The evening after a gunman killed 10 people at a high school in Santa Fe, Texas, Houston police chief Art Acevedo took to Facebook to write an impassioned plea for gun control, writing that he had hit “rock bottom” after the massacre.
“I spent the day dealing with another mass shooting of children,” Acevedo wrote in his post. “I know some have strong feelings about gun rights…I am not interested in your views as it pertains to this issue.”
The Santa Fe High School shooting, 35 miles outside of Houston, is far from the first mass shooting to affect Texas cities in the past few years. Six months ago, 26 people were killed at the Texas First Baptist Church in Sutherland Springs, Texas. And in 2016, a gunman killed 5 police officers in Dallas. At least 99 people have died in 8 mass shootings in the state since 1984.
Acevedo has called for stronger gun measures before, and on March 24 he joined in Houston’s March for Our Lives, one of many marches across the country spearheaded by teen survivors of the February shooting at Marjory Stoneman Douglas High School in Florida.
Here is his full Facebook post:
To all my Facebook friends. Today I spent the day dealing with another mass shooting of children and a responding police officer who is clinging to life. I’m not ashamed to admit I’ve shed tears of sadness, pain and anger.
I know some have strong feelings about gun rights but I want you to know I’ve hit rock bottom and I am not interested in your views as it pertains to this issue. Please do not post anything about guns aren’t the problem and there’s little we can do. My feelings won’t be hurt if you de-friend me and I hope yours won’t be if you decide to post about your views and I de-friend you.
I have never accepted the status-quo in anything I do and I’ve never accepted defeat. And I won’t do it now. I will continue to speak up and will stand up for what my heart and my God commands me to do, and I assure you he hasn’t instructed me to believe that gun-rights are bestowed by him.
The hatred being spewed in our country and the new norms we, so-called people of faith are accepting, is as much to blame for so much of the violence in our once pragmatic Nation.
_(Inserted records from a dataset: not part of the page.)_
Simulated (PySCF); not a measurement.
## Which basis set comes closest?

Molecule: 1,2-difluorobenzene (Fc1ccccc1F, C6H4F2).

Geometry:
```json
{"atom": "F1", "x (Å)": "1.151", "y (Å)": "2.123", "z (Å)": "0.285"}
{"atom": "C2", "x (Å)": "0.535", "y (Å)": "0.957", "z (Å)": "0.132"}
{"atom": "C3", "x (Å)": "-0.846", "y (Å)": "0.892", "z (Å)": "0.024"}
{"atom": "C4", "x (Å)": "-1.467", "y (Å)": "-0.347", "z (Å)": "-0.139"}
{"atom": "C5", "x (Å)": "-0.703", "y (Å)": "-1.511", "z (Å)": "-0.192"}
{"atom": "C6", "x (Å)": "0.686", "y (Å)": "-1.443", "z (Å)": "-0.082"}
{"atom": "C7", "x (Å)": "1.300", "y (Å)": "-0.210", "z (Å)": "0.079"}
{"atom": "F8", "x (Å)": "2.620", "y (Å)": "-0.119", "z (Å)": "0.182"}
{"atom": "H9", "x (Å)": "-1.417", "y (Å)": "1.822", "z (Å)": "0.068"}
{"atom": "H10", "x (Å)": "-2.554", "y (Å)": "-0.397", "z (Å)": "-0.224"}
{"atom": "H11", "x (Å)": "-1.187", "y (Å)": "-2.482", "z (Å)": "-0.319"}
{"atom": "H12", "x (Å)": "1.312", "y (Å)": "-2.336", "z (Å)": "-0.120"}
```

This isn’t a time for prayers, and study and Inaction, it’s a time for prayers, action and the asking of God’s forgiveness for our inaction (especially the elected officials that ran to the cameras today, acted in a solemn manner, called for prayers, and will once again do absolutely nothing).
I close by saying, I wish those that move on from this page the best. May God Bless you and keep you.